Written by: Svein-Egil Nielsen, CTO, Nordic Semiconductor
The market is looking strong for combined Bluetooth LE and cellular IoT (LTE-M/ NB-IoT) solutions.
A prime application bringing together short range technology using the license free ISM band with cellular using licensed spectrum is shipping containers. In that application, relatively inexpensive Bluetooth LE powered sensors could be used to monitor the condition of each item of cargo in a given container while a gateway using LTE-M (the version of cellular IoT best suited to mobile applications) could be used to track the container’s progress along the road.
Another application that would benefit from combining RF technologies is a multistorey parking lot whereby Bluetooth LE could be used to monitor spaces and guide drivers to vacant ones while a gateway using NB-IoT (the version of cellular IoT preferred where longer range and/or superior penetration of obstacles such as walls and ceilings is needed), aggregating data from many Bluetooth LE sensors could inform the remote lot owner about overall occupancy.

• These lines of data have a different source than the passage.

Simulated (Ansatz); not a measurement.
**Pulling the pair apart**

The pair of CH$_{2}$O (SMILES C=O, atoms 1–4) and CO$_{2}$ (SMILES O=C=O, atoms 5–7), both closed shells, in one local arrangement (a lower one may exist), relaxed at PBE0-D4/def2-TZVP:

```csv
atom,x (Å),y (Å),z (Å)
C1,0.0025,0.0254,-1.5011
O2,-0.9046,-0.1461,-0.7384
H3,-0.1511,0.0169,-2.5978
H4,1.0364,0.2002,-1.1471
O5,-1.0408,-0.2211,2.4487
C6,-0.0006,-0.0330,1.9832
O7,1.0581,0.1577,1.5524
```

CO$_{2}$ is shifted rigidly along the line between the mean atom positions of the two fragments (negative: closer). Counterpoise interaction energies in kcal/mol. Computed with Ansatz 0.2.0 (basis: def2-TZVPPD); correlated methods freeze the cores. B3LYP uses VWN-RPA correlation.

If the history of silicon technology teaches us anything it’s that solutions tend towards greater integration. That makes it likely that market driven demand will lead to a combined Bluetooth LE and NB- IoT/LTE-M integrated solution. It’s even possible that market pressure could lead to combined licensed/unlicensed RF spectrum LPWAN IoT wireless solutions - although I question the value of such a product. If unlicensed RF spectrum LPWAN technologies manage to survive the full scale roll-out of NB-IoT/LTE-M, there might be applications in remote parts of the world with no cellular infrastructure where it could be more commercially feasible to build an unlicensed LPWAN network. A combined LPWAN module could then typically use the cellular network but switch to unlicensed LPWAN when in that remote area. But it’s also possible the major cellular operators will build out infrastructure to even the most remote areas.
From an engineering perspective, combining cellular and unlicensed RF technology at the module level is not complicated. The bigger challenge is antenna design. Engineers can either use a single antenna (matching for multiple frequencies and sources) or use multiple antennas each dedicated to a tight range of operating frequencies. If multiple antennas are preferred, it’s important to ensure proper isolation between antenna systems to eliminate crosstalk.
Nordic has eased the challenges of combined product prototyping with the introduction of the Nordic Thingy:91. The product features Nordic’s cellular IoT solution, thenRF9160 SiP teamed with the nRF52840 short range wireless multiprotocol SoC. The nRF9160 SiP supports LTE-M and NB-IoT in the same compact package allowing designers to experiment with both versions of cellular IoT.